Posted by Elias Dummer on 2 September 2015

Once upon a time, Hamilton, Ontario, Canada – my hometown—was a blue-collar industrial giant, employing tens of thousands and producing sixty percent of our nation’s steel. Not anymore. Thousands of acres of industry sit largely empty and employ a meager five percent of what they once did. In my lifetime, our city has boasted little more than some of the poorest neighborhoods in the country and abandoned storefronts left to remind us of a bygone age. In more recent years we had come to be known by many as the “armpit of Canada” and we had started to believe—even about ourselves—that nothing good could ever come from Hamilton.

Until something incredible happened.

Fifteen years ago, churches began to work together to bless our city. These churches from different denominations—calling themselves TrueCity--gathered to worship together, listen to and learn from one another, and to imagine a better future for our struggling town. And, most importantly, they resolved to do something about it. In nearly abandoned neighborhoods that couldn’t see hope through the fog of poverty, Churches led the way in collaboration. Students followed suit, gathering several times a year to worship together and serve those in need, and nearly five years ago representatives from 35 churches gathered around a group of worship leaders from that event to send them out into the world to unite Christians and churches in worship and mission. That band was The City Harmonic, and it has been a joy to take that torch with us all around the world.

Today, Hamilton has experienced an incredible transformation and the once decayed downtown is booming amidst urban renewal and cultural revival. Churches are growing and, in many cases, doubling in size. We’ve still got a long way to go, but our hometown has become a place characterized by hope, not desperation.

If there’s one thing I’ve learned from being a part of this movement is that it would be a tragedy to wait until we agree on everything before being willing to do something together as the Church for the good of our communities. This isn’t to say that our theology or traditions are irrelevant, but rather that we must hold them humbly. Christian Orthodoxy, particularly that found in our creeds, is a much broader brush than most of us would want to admit, and I think it is essential that we recognize that we’re all trying to figure it out, and it has been this way for nearly 2,000 years.

But here’s the incredible part, and it’s incredible whether we’re talking about the people in the pews on our Sunday mornings or the churches we try to rally together… we don’t unite the Church, Jesus does. Meaning, if we are in Christ, we are One. Jesus has made us family.

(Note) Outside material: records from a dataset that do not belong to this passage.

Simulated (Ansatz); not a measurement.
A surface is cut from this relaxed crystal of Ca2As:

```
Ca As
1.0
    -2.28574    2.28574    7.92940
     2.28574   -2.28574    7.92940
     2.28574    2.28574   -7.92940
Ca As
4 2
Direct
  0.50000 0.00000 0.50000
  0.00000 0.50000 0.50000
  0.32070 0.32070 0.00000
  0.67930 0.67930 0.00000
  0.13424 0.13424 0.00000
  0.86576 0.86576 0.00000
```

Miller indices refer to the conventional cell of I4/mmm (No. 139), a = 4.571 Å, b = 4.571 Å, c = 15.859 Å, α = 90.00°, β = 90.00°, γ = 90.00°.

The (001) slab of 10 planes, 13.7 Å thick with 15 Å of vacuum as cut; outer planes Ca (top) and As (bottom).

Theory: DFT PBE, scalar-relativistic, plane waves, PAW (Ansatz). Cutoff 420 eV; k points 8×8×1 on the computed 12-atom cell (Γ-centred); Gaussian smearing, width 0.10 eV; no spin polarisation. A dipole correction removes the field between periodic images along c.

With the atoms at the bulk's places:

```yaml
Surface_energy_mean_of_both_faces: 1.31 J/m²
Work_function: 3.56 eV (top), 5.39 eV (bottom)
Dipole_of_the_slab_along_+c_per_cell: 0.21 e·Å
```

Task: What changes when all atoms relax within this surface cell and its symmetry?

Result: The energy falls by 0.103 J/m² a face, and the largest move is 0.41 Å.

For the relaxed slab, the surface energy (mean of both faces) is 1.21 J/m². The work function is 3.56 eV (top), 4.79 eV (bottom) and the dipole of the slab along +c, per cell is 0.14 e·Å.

Every time we gather to worship in our churches, we must remember that our unity is found not only in our common beliefs, but in the person of Jesus. Salvation and reconciliation come not just from a good idea that we happen to agree with, but from an ever merciful, flesh-and-blood man from a town from which nobody believed good things could come. This man was crucified and died only to return and ascend to rule as Lord, promising future hope and the eventual redemption of all things. This man was fully man and fully God. Belief in the Trinity is essential to the Christian faith, in part, because it is the best explanation for the historical event of Jesus’ death and resurrection. Essentially we believe that God, who exists throughout all of our story and Scripture in three distinct persons, is still One. He says so himself!

Incredibly, Jesus’ prayer for us found in John 17:22-23 reveals that his desire is that we, his followers, would be “One As We Are One.” It is a prayer for unity in the Church. And then, by the cross and empty tomb, He made it possible.

In Jesus, our divided lives can become whole as we learn to love Him with our whole bodies, our souls and our minds. In Jesus, if we’re willing to be changed, our divided neighborhoods can taste reconciliation and justice. In Jesus, there is a unity that goes beyond our alliances of convenience, and is born of radical and loving grace. For the sake of the world, the very same world that God loves so much that He gave Himself for it, let’s strive to stand shoulder-to-shoulder as the family that we already are.

Believers of different backgrounds, races, struggles but one Church. Churches of different denominations, traditions, cultures, but one Bride. Make us One.